Buying or selling a home requires a professional REALTOR

The economy is strong, unemployment is low, and home prices on the rise. The demand from buyers is still strong and inventory is increasing. These indicators are very tempting for some sellers. They see the strength of the market and houses selling quickly. As a result, they are tempted to try to sell their homes on their own rather than using the services of a real estate professional.

Realtors are highly trained in the laws and requirements of selling houses. There are many moving parts to selling a house, many laws to abide by, and several potential pit falls along the way. Realtors are experienced in these areas as well as negotiations. While, in most cases, the seller is not. Sellers must realize that their ability to negotiate the deal and navigate the legal aspects of a sale, will determine whether or not they get the best deal for themselves and their families, and if they are positioning themselves for litigation.

My intent is not to frighten anyone with the thought of potential litigation, but the laws are very clear and direct when it comes to such a large financial transaction. There are many regulations and laws governing the sale of a home, and ignorance of a law is not an accepted defense. So, if you intentionally or inadvertently break one of these laws or regulations, you are opening yourself up for potential litigation.

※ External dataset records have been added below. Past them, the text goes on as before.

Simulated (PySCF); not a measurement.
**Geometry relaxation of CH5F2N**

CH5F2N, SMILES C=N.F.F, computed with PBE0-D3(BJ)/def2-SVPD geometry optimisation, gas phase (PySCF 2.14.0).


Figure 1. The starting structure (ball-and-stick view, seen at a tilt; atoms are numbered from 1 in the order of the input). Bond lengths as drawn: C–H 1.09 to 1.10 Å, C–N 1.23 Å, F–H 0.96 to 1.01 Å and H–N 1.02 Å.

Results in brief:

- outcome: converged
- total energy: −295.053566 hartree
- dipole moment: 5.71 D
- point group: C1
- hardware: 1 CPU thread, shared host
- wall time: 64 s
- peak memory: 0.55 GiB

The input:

As an example: Let’s say that at one time, while you owned the home or before you owned the home, you knew there was flood damage. If you do not disclose all material facts pertaining to the home, and the buyer later on discovers that you knew, you are liable.

If you decide to do FSBO, here is a short list of the people the seller must be prepared to negotiate with:

The Buyer. The buyer is going to want the best deal possible. If a buyer is unrepresented, then they will want to you to discount the house by 6%, which is what you would have paid in commissions had you listed with a Realtor. If they are represented by a Realtor , then they will want a discount of 3%, which is the selling agents commission.

The Buyer’s Realtor. The buyers Realtor has only one duty: To solely represent the best interests of their client. You the seller are not their client.

The Home Inspection Company. These companies inspect your home from top to bottom, and the access and timeframe are strictly governed by law. The inspector will always find things wrong with your home, that’s their job. How you handle the inspection and the results are critical.

The Termite Inspector. If the inspector finds evidence of termites, how do you handle it. If you intentionally cleared any evidence of termites, but know you have termites, and you fail to disclose, you are liable. Also, who pays for the termite treatment.

The Buyer’s Lender. Are you good enough to look at a potential deal and know if it is a solid finance deal. Do you know what to ask the lender? Are you legally able to ask these questions. One of the scariest parts of a real estate transaction is the financing. As Realtors, the lender has to speak with us and give us weekly updates on the loan process.

The Appraiser. Do you know how to properly provide an appraiser with comps to substantiate your sales price? Do you know how to properly question an appraisal? What happens if the home does not appraise for the sale price?

The Title Company. Hiring the right Title Company is critical to the process. Realtors usually are able to negotiate the title fees for their clients. Remember, they deal with the title company frequently and have strong relationships.

The City, Town or Municipality. If you need to get copies of permits, or if the county records do not match your information, or if there were additions to the property that may not have been permitted, you must know who and how to deal with. I’ve seen this very issue kill deals.

The Buyer’s Buyer. What if your buyer has to sell their home before buying yours? Do you know how to properly investigate the strength of their buyer? How to navigate your buyers buyers transaction, this is tricky.

These are just a few of the things you need to keep in mind when deciding to sell your home as FSBO. There any other potential issues or pitfalls.

Bottom Line

On average, 75% of all FSBO’s sign with a Realtor within 60 days of listing their home for sale as FSBO.

Statistically speaking, homes sold by FSBO sell for an average of 6% less than those sold by a Realtor.

During the last 20 years the percentage of FSBO has steadily decreased. The cost and aggravation of selling your home on your own is more than most homeowners can handle.